NP: Jenny you know how to wound don't you! Right there are four seconds for you on horror films starting now.

JE: Sometimes a popular...


NP: Peter Jones has challenged.

PJ: Hesitation.

PM: Yeah!

NP: Yes!

JE: Oh I didn't!


JE: All I did was breathe!

NP: I know but it was hoist on your own petard! He was showing he has got quicker reflexes than you! he got in before you even started!

JE: I was just going to say that...

NP: Peter got in, Peter you have three and a half seconds on horror films starting now.

PJ: I don't like them! They're not really entertainment...


PJ: Would this be a more amusing...

NP: Jenny got in first.

JE: He hesitated.

NP: Yes he did. Right Jenny you've got two and a half seconds on horror films starting now.

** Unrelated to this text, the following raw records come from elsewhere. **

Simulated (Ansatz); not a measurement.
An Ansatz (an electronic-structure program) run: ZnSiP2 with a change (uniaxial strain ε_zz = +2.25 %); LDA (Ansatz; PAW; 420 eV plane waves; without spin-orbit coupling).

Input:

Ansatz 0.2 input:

JE: I don't like them either!


NP: Peter you challenged, yes?

PJ: She er, what did she... what did she say....

NP: Well done Peter, you've got one and a half seconds on horror films starting now.

PJ: What can I do with one and a half seconds?


NP: Yes! Jenny Eclair and Peter Jones got points in that round and they've still equal and moving forward but they haven't caught up Kit and Paul yet. Kit your turn to begin, oh what a subject, training a crab to walk forward.

KHH: What?

NP: Can you pause for thought I think first, then take, gird your verbal loins and forge into that one, 60 seconds starting now.

KHH: Because of my blameless moral rectitude of course, my acquaintance with crabs is not as intimate as that of Nicholas Parsons, for example! However should one wish to train a crab to walk forwards, the answer is to disguise oneself as a prawn with some seaweed and walk up and down in front of it blushing prettily and provocatively. If this fails, you can tie a piece of kennermeat to a... length of thread...


NP: Peter you've challenged.

PJ: Hesitation.

NP: Hesitation, correct Peter. Thirty-seven seconds are available for you to tell us something about training a crab to walk forwards starting now.

PJ: Ian Messiter invented this game 30 or more years ago. And he still supplies the subjects. And it's my opinion that he's now lost his marbles!


PJ: Trying to train a crab to walk forwards would be trying to train a whippet to walk sideways!


PJ: Quite a waste of time and...

NP: Kit challenged.

PJ: ...probably you'd incur the wrath of your...

KHH: Oh no, no, you're allowed to say walk, aren't you?

NP: Yes!

KHH: I beg your pardon, I'm sorry.

NP: Because walk is one...

KHH: I humbly beg your pardon.

NP: Just to remind the listeners, you can repeat the subject on the card and Kit challenged for walk and he did repeat it, but it's on the card. So Peter, an incorrect challenge, a point to you, you continue on that subject, 10 seconds starting now.

PJ: You see the idea would be to very cruel to the crab and that would incur the wrath of the Royal er Institute for er...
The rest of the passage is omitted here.